NETHERLANDS - The new indexation label for pension funds' participants should not only indicate the expected quality of the future indexation, but also provide clarity on the entire pension arrangements, consulting firm Aon has argued.
Rajish Sagoenie, executive director of Aon Actuarial Services in the Netherlands, has claimed the present concept will create confusion because it doesn't take into account the nominal claims of promised benefits.
"Even if the quality of the promised indexation is good, if the underlying scheme is poor, the outcome will still be disappointing," he explained.
"Therefore, the indexation label should be aimed more at making clear which amount workers will receive when they retire. All relevant surveys show people are mostly interested in concrete net amounts," Sagoenie added.
The actuary acknowledges adding the suggested information would require more work to produce the label, and will increase the challenge of providing clarity too.
"I am not claiming to offer the perfect solution. But the proposed (simple) codes in the present concept might work for fridges and cars, though not for a complicated financial product as a pension," Sagoenie continued.
In the opinion of the Aon director, the proposed indexation label has more disadvantages. "It will make employers more cautious on their promises," he pointed out.
"In addition, following the accounting rules of IFRS, it will make companies keen to remove the pension liabilities from their balance, accelerating the trend from defined benefit schemes to defined contribution arrangements."
Leny van der Heiden, acting director the Association of Industry-wide Pension Funds (VB) strongly disagrees with Sagoenie. "The indexation label is not meant to provide a link with the quality of the scheme, but to offer clarity on the quality of indexation," she stressed.
"Moreover, Sagoenie's comments are very premature. The pension regulators DNB and AFM, as well as the three pension funds' umbrellas and the social partners are still engaged in discussions about the exact set-up of the indexation label," Van der Heiden added.
Jan van Miltenburg, manager supervision pension providers at AFM which is commissioned to check communication, also underlines that the indexation label is purely aimed at future indexation.
"We support information that provides an insight in the quality of an entire scheme as a next step. But this information should be shown in a different label," Van Miltenburg said.
The indexation label is part of the requirements on communication of the new Pension Acts. It will be mandatory as of 1 January 2009. However, pension schemes can use the label as of 1 July 2008.
Meanwhile, the €221bn civil service scheme ABP has granted its participants a 4% indexation next year. This includes a full indexation of 2.05%, plus an extra indexation of 1.96% to make up for a shortfall in the past years.

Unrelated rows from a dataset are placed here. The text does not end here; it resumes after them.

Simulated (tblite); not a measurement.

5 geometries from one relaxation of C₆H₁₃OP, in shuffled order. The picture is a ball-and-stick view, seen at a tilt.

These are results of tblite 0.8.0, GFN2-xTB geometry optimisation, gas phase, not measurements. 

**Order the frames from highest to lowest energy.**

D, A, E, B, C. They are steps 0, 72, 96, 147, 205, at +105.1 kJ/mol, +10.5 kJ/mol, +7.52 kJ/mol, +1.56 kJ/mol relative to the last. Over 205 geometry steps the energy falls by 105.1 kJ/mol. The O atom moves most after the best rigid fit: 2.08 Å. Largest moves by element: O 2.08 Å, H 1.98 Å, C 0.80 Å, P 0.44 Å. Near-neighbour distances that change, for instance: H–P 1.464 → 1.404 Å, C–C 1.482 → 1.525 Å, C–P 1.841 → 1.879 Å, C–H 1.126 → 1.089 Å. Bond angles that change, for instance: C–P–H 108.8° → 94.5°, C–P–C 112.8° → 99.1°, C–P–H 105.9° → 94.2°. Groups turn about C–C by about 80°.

Moreover, ABP - with a coverage ratio of 148.3% now - will pay its 700,000 pensioners a €300 bonus in March. The scheme has decided to increase its participants' contribution by 0.4% to 19.6%.
Dick Sluimers, chief executive of ABP, told IPE this is not the first bonus the pension fund has paid, as it gave members a bonus of €100 at the introduction of the euro.
"With the post-indexation ('na-indexatie'), we will bring everyone to the same level as they would have been if we would not have shortened[ implementation between 2003 and 2006]."